Couple choosing from restaurant menu

The menu matrix is a method of categorizing a menu and providing a detailed breakdown of each dish. It helps you understand the popularity and profitability of your menu items so you can increase sales and reduce food waste. The menu matrix is formatted onto a spreadsheet or database so menu engineers can easily apply the findings to their menu designs.

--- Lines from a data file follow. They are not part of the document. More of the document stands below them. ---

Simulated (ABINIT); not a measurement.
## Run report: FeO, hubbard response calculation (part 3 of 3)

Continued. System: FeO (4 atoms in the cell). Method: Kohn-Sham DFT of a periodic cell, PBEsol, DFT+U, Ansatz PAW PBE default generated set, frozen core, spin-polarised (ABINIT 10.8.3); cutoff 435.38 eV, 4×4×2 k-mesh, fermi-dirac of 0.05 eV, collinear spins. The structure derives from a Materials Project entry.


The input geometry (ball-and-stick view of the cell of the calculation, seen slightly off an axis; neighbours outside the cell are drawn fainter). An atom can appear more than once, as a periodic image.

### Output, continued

How to Use the Menu Matrix

Plotting out your menu items with the menu matrix is the easiest way to discern their ranking. The menu matrix tracks an item's popularity and profitability. Choose a timeframe to track your menu items. Record the volume sold of each item along with the profit brought in by each menu item. Plot the information on a graph; the Y axis will reflect the volume sold, and the X axis will reflect the profit of the item.

Menu Matrix Template

Menu engineering matrix graph charting popularity and profitability

In the menu engineering field, common terminology groups together different levels of profitability and popularity:

  • Plowhorses: Low Profitability and High Popularity - Plowhorses are menu items that do not have a high-profit margin but are crowd-pleasers, making them essential to your menu. A classic example is steak or fresh-caught, unique fish. You might consider using less expensive ingredients or decreasing the portion size to make it more profitable. If the item continues to have a small profit margin, you should avoid upselling or featuring it on your menu.
  • Dogs: Low Profitability and Low Popularity - Dogs represent food items that are ordered infrequently and have a low-profit margin. Consider removing these items from your menu. However, there are cases when you may want to keep Dogs on your menu. One example may be kids' options, such as a grilled cheese or kiddie burger, which may not sell often but are important to keep on your menu for families. If continuing to offer items in this category, avoid upselling or accentuating them on your menu.
  • Stars: High Profitability and High Popularity - Stars are the items that have a high-profit margin and customers order frequently. Typical examples include pasta or popular cocktails, like margaritas. You should showcase Stars the most on your menu, promote them, and avoid drastically changing their ingredients.
  • Puzzles: High Profitability and Low Popularity - Puzzles are items that have a high-profit margin but are hard to sell. The recipes of these items may need to be tweaked to appeal to guests. Additionally, servers should upsell these menu items, and menu engineers recommend highlighting them on your menu.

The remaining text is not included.